Role-playing with Clare Rojas

Exhibit Through the Woods offers delicious conundrum

Clare Rojas’ exhibition Through the Woods at the ACA Gallery of SCAD is a delicious conundrum. Five years worth of Rojas’ prints, paintings, and drawings deftly relate a series of fables with messages as varied as her influences. The mythology extends to the artist herself: Rojas will close the show Thurs., April 1 at 6 p.m. with a performance by her banjo-picking alter ego, Peggy Honeywell.

Rojas appropriates, mixes and matches everyday images. A mysterious narrative connects three works hung together on one of the gallery’s walls. In “Red Hooded Man,” a bearded male with slanted eyes and an aquiline nose appears in profile, dressed in a flat red hood. It would seem that Little Red Riding Hood has undergone a kind of sex change. Below him, “Barn with Yellow Sun” reveals the little structure awash in tones of gray and outfitted with patterned doors. The barn sits nestled in a flat field of red grass; a small yellow circle perched in the sky just above its roof. “Maddy” offers a color aquatint etching of a dog-like animal in profile, but it’s uncertain if it’s the Big Bad Wolf, a predatory fox or a family pet. All three works playfully evoke folk art and fairy tales. The combination feels like being on a rocking horse without knowing precisely which way it’s rocking.

Rojas renders many of her works here on substrates of paper, wood or cloth. All are painted in a lovingly flat way with solid colors outlined in black or contained in a geometric shape. Rojas’ use of gouache, a distinctly luminous opaque watercolor, lends richness to the works’ one-dimensionality. In addition to figurative compositions, the artist conjures inventive botanicals – ingenious simplifications and stylizations of form and geometry.

Through the Woods is rife with portraits – perhaps self-portraits. But like an actress taking on a character with many guises and disguises, Rojas presents a complicated tableau. This is especially true for the female farmer in “Final Sun with Poppies.” She’s dressed in a mustard-colored tunic, heavy boots on her feet, a bun in her hair. Her right hand floats outstretched, palm down, as if trying to protect the flowers from the glaring sun. There are parallels in color and form between the sun and her dress, suggesting an intimate connection between the woman and nature.

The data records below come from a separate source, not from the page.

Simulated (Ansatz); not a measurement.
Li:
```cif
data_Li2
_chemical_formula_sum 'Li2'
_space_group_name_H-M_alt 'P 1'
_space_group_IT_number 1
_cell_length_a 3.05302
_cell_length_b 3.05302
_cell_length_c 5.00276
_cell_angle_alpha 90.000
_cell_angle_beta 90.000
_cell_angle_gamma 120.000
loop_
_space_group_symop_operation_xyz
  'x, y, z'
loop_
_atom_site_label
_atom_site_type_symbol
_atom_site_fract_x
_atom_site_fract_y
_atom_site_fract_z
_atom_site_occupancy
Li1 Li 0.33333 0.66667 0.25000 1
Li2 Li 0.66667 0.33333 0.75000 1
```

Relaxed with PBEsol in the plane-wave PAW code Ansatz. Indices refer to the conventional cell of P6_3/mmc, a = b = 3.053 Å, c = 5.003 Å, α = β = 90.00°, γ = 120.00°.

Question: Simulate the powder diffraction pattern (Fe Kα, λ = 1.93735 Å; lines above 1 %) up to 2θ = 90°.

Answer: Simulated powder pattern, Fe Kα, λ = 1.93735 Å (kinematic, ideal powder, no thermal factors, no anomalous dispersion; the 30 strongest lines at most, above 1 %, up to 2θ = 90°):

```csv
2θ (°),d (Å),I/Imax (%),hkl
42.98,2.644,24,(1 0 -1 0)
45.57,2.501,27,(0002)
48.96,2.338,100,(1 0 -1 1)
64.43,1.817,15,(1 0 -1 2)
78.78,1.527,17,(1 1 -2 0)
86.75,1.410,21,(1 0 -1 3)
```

Rojas taps into every kind of people’s art – from graffiti to street signs to the hexes on the sides of barns in Pennsylvania Dutch country. Ultimately, Rojas aligns herself with those icons of feminist art who draw on vernacular imagery to examine their own identities and roles as women. It’s as if she’s Grandma Moses dancing around the barnyard dressed like Frida Kahlo while blowing kisses to Kara Walker.